Judge, breeder and former editor of the Welsh Pony and Cob Society journal David Blair adds: “The Llanarth cobs are conformationally correct animals and their attributes make them ideally suited to riding. They are active, free-moving cobs, without excessive knee action, combined with the much-needed trainability essential for success in the modern performance world and something witnessed in Fair Lady [at the 2019 Brightwells Sale].”
The stallion Llanarth Braint, bred in 1948, marked a turning point for the stud, with a movement that showcased the Llanarth cobs’ quality, and one that can be seen in the stud’s current progeny.
“Braint really was quite prepotent in that so many of our animals have this fabulous action, where they use themselves behind and in front, and it comes through from him,” says Ann.
It was not until Pauline and Barbara ventured beyond the confines of Cardiganshire, however, that his quality was recognised.
“There is no doubt that Braint was viewed with suspicion, as he was the only cob stallion at that time not docked,” adds Ann.
The women had a vision to showcase the breed beyond Wales, however, and it was in England that Llanarth Braint garnered the praise he deserved, standing supreme at the Ponies of Britain Show at Harrogate in 1958.
“In the early 1950s the women set their goals at a high level, but the market was limited because few people outside Wales realised or understood the merit and quality of Welsh native breeds. It was imperative to put the emphasis on promotion and to show breeders outside Wales the quality and distinctiveness of their product,” writes Teleri.

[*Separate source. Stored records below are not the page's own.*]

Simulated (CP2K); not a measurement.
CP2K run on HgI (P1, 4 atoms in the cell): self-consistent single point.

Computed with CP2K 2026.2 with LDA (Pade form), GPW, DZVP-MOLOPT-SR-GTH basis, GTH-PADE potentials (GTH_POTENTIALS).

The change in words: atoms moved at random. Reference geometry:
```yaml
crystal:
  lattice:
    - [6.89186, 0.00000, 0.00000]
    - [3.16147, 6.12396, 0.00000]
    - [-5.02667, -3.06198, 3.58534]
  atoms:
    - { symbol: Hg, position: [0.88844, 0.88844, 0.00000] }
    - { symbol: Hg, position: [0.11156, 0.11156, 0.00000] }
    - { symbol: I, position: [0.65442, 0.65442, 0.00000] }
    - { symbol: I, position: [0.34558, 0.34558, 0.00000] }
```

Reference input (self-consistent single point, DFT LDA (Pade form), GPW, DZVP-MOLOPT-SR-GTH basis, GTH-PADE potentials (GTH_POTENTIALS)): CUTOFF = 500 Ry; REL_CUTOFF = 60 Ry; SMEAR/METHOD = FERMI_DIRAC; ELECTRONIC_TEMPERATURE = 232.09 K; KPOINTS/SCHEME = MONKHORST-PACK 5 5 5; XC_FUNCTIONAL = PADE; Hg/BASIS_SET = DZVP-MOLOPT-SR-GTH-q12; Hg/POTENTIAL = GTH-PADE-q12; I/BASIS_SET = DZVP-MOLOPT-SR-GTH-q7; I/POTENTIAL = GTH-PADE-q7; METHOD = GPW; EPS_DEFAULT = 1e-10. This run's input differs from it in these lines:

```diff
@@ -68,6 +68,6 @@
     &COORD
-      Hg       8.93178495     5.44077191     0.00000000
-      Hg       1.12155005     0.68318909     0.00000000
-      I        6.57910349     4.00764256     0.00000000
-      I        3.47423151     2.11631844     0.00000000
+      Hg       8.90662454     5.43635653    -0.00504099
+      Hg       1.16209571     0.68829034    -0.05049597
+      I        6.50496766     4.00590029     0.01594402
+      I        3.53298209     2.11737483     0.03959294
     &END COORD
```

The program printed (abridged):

They travelled across the country from Ascot to Edinburgh with the cobs and, by the late 1950s, they had become well known and respected. Back at home the estate had expanded to 300 acres, but in 1961, despite the prosperity, Barbara decided to leave Blaenwern for London, prompted by her mother’s ill health. It was at this stage that Enid retired from her professorship at the Guildhall School of Music, sold her house in Regent’s Park and moved to Blaenwern, investing in the farms and stud.
In October 1964, Pauline turned her attention to bringing people to Llanarth, with the first sale of Welsh cobs at Blaenwern — and the only one of its kind.
“That first sale was Miss Taylor being very forward-thinking,” says Ann. “She had a very broad vision and wasn’t at all parochial.”
For David Blair, Pauline was “the pioneering ambassador of the Welsh cob”.
“She campaigned the breed beyond the boundaries of the Principality [Wales] to places where the cobs were unknown other than by name, and the 1964 sale brought the people to the Principality,” he says, with subsequent sales flourishing in popularity.
In Pauline’s 1964 catalogue foreword it read: “Llanarth Stud is the largest stud of Welsh cobs and ponies of cob type in existence and was founded some 20 years ago. The aim was to breed a type which, while losing nothing of the true native pony quality, substance and stamina of the old-fashioned cob, would also have real riding quality and above all free forward action from the shoulder.”
These are qualities Ann hopes “we are striving to carry on after all these years…”
‘Rack and ruin’
In 1964, Len Bigley had arrived at Blaenwern for a holiday job from Shropshire and never left. “He had a place at college and everything, and I don’t think his mother ever forgave him,” laughs Ann. His first day was not without incident; after failing to secure a stable door, a stallion made straight across the yard to fight with another through the top door.
“Never having dealt with stallions, I raced across and tried to separate them,” Len remembers in The Ladies of Blaenwern. “The stallion kicked out and caught both my knees. I caught the stallion but I was feeling very sorry for myself.”
By the end of the 1960s, however, this unpromising start was a distant memory; he’d become an accomplished handler and judge of cobs, the stud was producing a long line of champions and their cobs were being transported across the globe, with the palominos in high demand in Europe’s circuses.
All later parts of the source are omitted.